ITEM 5.03 AMENDMENT TO ARTICLES OF INCORPORATION OR BYLAWS: CHANGE IN FISCAL YEAR
Effective January 27, 2022, the Board of Directors of First Northern Community Bancorp (the “Corporation”) amended and restated the Corporation’s Bylaws to change
the age of mandatory retirement for directors of the Corporation from 72 to 75. A copy of the Corporation’s Amended and Restated Bylaws is attached hereto as Exhibit 3.1 and incorporated herein by reference.

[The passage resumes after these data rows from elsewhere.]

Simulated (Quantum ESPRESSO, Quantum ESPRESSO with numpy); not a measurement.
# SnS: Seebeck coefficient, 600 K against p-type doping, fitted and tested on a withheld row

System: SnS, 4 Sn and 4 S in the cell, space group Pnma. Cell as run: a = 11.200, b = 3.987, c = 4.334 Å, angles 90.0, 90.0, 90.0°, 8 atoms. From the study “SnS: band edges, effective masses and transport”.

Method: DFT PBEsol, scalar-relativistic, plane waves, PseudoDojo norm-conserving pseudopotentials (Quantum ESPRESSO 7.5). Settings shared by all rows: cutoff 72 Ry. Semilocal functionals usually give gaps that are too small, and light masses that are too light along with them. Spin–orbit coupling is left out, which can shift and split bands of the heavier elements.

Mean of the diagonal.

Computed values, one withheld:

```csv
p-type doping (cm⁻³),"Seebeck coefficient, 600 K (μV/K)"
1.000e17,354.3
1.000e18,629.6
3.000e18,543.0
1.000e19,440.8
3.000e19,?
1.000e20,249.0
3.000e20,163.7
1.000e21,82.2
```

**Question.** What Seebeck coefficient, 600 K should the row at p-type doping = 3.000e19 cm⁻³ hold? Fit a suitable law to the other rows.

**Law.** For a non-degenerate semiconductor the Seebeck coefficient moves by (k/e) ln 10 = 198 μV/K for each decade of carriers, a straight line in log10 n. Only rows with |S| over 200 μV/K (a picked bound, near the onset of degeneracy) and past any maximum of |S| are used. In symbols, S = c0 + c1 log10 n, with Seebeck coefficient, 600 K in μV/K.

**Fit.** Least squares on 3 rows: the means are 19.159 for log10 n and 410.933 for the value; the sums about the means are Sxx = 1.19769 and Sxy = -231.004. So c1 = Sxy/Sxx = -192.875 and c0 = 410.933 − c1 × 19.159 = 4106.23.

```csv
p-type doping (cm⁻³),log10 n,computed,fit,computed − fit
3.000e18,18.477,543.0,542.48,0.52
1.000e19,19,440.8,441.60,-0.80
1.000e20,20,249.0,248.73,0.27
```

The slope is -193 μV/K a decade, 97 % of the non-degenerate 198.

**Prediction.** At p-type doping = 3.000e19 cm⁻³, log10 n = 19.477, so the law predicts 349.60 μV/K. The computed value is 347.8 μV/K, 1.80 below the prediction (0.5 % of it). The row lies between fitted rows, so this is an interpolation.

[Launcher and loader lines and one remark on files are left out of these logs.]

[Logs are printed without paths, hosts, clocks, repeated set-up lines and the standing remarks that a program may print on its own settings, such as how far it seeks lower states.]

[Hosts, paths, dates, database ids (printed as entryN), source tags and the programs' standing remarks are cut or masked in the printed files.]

ITEM 7.01 REGULATION FD DISCLOSURE
On January 28, 2022, First Northern Community Bancorp issued a press release concerning financial results for the 4th quarter of 2021, a copy of which
is furnished as Exhibit 99.1 and incorporated herein by reference. The information disclosed in or incorporated by reference into this Item 7.01, including Exhibit 99.1, is furnished and shall not be deemed “filed” for purposes of Section 18 of the
Securities Exchange Act of 1934 or otherwise subject to the liabilities of that section, nor shall it be incorporated by reference in any filing under the Securities Act
of 1933, except as shall be expressly set forth by specific reference in such a filing.
ITEM 8.01 OTHER EVENTS
On January 28, 2022, the Board of Directors declared a 5% stock
dividend, payable March 25, 2022, to shareholders of record as of February 28, 2022.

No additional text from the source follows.